The papyrus fragments which are now attributed to Seneca the Elder had been kept for some time among the Herculaneum Papyri in the National Library of Naples. The fragments of the papyrus have survived because the fire that engulfed them during the eruption prevented them from deteriorating. The text belongs to "Historiae ab initio bellorum civilium" by Lucio Anneo Seneca, a work also known as "Oratio in Senatu habita ante principem".

Lucius Annaeus, also known as the Orator, lived between 54 BC and 39 AD, was the father of the famous philosopher Seneca the Younger. Originally from Corduba (Spain), he lived his entire life in Rome until his death in 39 AD.

In the 1700s, 125 Latin papyri were recovered from the excavations of Herculaneum. The papyrus fragment PHerc 1067 was studied by the philologist Valeria Piano, who managed to identify the author of the text.

Preliminary studies had indicated that this was a work of a high standard for the elegance of its writing and form. The first hypothesis, soon after discarded, saw Lucio Manlio Torquato (a politician belonging to Gens Manlia) as the author of the papyrus.
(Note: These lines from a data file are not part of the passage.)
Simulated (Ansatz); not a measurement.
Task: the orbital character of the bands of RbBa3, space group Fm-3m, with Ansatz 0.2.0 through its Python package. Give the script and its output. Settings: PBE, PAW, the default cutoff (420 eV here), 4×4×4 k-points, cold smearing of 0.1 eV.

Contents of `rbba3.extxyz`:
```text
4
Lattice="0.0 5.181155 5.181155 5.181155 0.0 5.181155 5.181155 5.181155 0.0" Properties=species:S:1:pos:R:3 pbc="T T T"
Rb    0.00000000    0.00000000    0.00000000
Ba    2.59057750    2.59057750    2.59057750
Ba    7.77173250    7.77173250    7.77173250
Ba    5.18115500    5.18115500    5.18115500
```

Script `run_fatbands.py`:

The papyrus is made up of 16 fragments from the same 13-metre-long scroll, which deals with the historical and political subjects of the early years of the principates of Augustus and Tiberius (27 B.C. - 37 A.D.). It was to contain a political speech composed of Lucius Manlius Torquato and delivered in the Senate before the emperor (hence the initial error as to its authorship).

The meticulous study of the philologist was accompanied by the latest technology, in fact, thanks to the help of elaborate microscopes and multispectral images, it was possible to reconstruct the Roman text on computer.